Investing.com | Jan 30, 2018 06:30AM ET
US equity indices all fell yesterday, tumbling the most since the start of 2018. At the same time US Treasuries sold off, pushing yields to their highest levels since April 2014, as the dollar strengthened against all major currencies.
The S&P 500 underperformed all major US indices, falling 0.67 percent, the most since September. The Dow Jones Industrial Average dropped 0.66 percent, the most since August. The NASDAQ Composite declined 0.51 percent, 'outperforming' the other major US indices. As well, the Russell 2000 lost 0.59 percent of its value, retreating from its all-time high, posted last Wednesday, double the distance down versus its sister US indices.
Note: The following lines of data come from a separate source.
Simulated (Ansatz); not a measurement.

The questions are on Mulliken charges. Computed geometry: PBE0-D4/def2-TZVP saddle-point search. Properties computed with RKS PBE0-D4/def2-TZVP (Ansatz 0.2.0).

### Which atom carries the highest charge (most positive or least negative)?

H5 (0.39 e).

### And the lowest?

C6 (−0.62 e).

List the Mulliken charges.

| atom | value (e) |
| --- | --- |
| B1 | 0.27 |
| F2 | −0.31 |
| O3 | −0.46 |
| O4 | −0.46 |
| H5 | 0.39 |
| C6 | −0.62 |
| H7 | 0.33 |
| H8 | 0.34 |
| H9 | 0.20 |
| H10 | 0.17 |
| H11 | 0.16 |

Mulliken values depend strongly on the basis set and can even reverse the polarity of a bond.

This morning, global stocks—from Japan’s TOPIX to Hong Kong’s Hang Seng and mainland China’s Shanghai Composite, to Australia’s S&P/ASX 200, to Europe’s STOXX 600—took their cue from their US counterparts. All sold off.
Greenback: Central Cog of the Market's Structure
German bonds fell yesterday, for a fourth straight day, pushing the 5-year yield into positive territory, as it broke above zero percent for the first time since April 2014, hitting its highest level in more than two years. Investors sharply increased supply and reduced demand after Klaas Knot, the current President of the Dutch central bank and a member of the ECB's Governing Council, said Sunday that quantitative easing has accomplished all it can and therefore should no longer be continued.
Bond investors have been worried since last June of a dotcom-like crash in the bond market, when the Federal Reserve announced it would gradually begin selling off some of its gargantuan bond portfolio, flooding the market. At the same time it indicated it would begin raising rates, another bond downer, as investors sell their bond holdings in order to buy higher yielding bonds.
While a stock decline generally leads to a Treasury rally, as investors rotated capital out of growth assets into safe havens, bonds have fallen in tandem with stocks. Klaas' comments added to expectations that central banks worldwide will reduce stimulus as the global economic outlook improves.
Moreover, despite the worst stock slide in four (SPX) to five (Dow) months, safe haven assets fell too, along with all major currencies. The yen fell 0.20 percent while gold slid 0.64 percent.
The highest 10-year yields since April 2014 have attracted a lot of international investors, whose asset purchasing has included buying the dollar. However, the dollar-bounce only serves to help bears slam it further and harder. After six straight weekly declines the buck is on track to close the month 3 percent lower as most investors are long euro-short dollar.
The dollar is the central cog in the complex market structure. Last week, stocks advanced while the greenback continued to retreat. Yesterday, the USD rose while stocks slipped. Treasuries share a negative correlation with the dollar, as the higher yield increases dollar demand, structuring a dollar-yield positive correlation.
That positive correlation has broken down since November, however, when the dollar entered its recent decline and Treasury yields started moving higher. The disconnect may be attributed to a steeper rally in stocks, which sucked up demand, pulling it away from Treasuries which are on the edge of a cliff as QE winds down and higher rates become palpable.
The retreat of Treasuries took benchmark yields above 2.7 percent, but European government bonds edged higher as traders await growth data.
The question investors now struggle with is whether the highest yields since 2014 could turn the capital rotation back out of equities—which are already at record-setting highs—and into bonds. Their decline might provide a buying opportunity at the same time that buy-and-hold yield investors may boost Treasuries.
An additional example of the dollar's importance to inter-market commerce and interconnectivity is the price of oil. When the dollar was falling, oil was rising. Yesterday, however, when the greenback rebounded, crude's price fell.
The yen climbed this morning, trading within a potential bearish pennant, the second one since mid-January. Sterling slumped for a second day, its third day decline in four trading days.
Bitcoin dropped below $11,000, resuming its bearish pennant pattern. It's not the only cryptocurrency currently in focus for many investors. A brewing Tether scandal has generated headlines too.